But these resources are the reason powerful nation-states like the United States and China have a special interest in Greenland. Greenland is also a hotspot for climate change and during his Arctic Circle speech, Prime Minister of Greenland Mute B. Egede made it clear that no drilling of oil will take place on his watch.
Hardenberg says he is happy with the result and convinced that the time the authors spent in Greenland helped them to fully understand the issues.
"You can only research up to a certain point from afar."
However, since the show premiered, reviews in the Greenlandic press have been mixed.
“It quickly becomes a caricatured depiction of a beautiful land with noble people who are submissive,” wrote Member of the Folketing and Inuit Ataqatigiit, Aaja Chemnitz Larsen in Sermitsiaq.
- A Danish political drama TV series, created by screenwriter Adam Price, which gathered great acclaim across the world.
- It ran for 3 seasons between 2010 and 2013, and after a near-decade hiatus, the new season is on DR in Denmark and on Netflix.
- Meaning “The Castle” in Danish, the name Borgen is the nickname for Christiansborg castle in Copenhagen. It is the House of Parliament and The Queen and the Prime Minister’s office also have a base there.
- Last year, the BBC made a list of the 100 best TV series and Borgen ended up in 40th place.
- Previous a colony of Denmark that became a constituency in 1953.

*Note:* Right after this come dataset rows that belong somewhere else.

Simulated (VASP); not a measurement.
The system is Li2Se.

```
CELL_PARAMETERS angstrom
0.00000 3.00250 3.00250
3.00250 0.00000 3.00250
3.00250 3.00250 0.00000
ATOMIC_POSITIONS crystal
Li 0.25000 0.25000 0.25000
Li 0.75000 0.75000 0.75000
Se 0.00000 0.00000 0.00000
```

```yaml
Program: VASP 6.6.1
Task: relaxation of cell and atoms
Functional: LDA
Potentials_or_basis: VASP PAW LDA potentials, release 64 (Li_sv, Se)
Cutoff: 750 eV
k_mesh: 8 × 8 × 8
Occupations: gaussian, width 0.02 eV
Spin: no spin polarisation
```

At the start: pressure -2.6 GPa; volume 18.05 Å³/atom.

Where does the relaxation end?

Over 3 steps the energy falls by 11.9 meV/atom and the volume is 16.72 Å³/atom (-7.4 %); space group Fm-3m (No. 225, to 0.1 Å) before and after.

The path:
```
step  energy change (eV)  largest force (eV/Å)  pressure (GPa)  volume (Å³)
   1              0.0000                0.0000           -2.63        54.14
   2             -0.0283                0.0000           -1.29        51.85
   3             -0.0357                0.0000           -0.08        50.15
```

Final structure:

- Granted Home Rule in 1979 and Self Rule in 2009.
- Under the Self-Rule Act, Greenland has the right to self-determination and the option of independence.
- Greenland is part of the Danish Commonwealth.
- Greenland is still financially dependent upon Denmark, as the country bolsters the Government of Greenland’s economy with an equivalent of approximately DK 3.8 billion per year.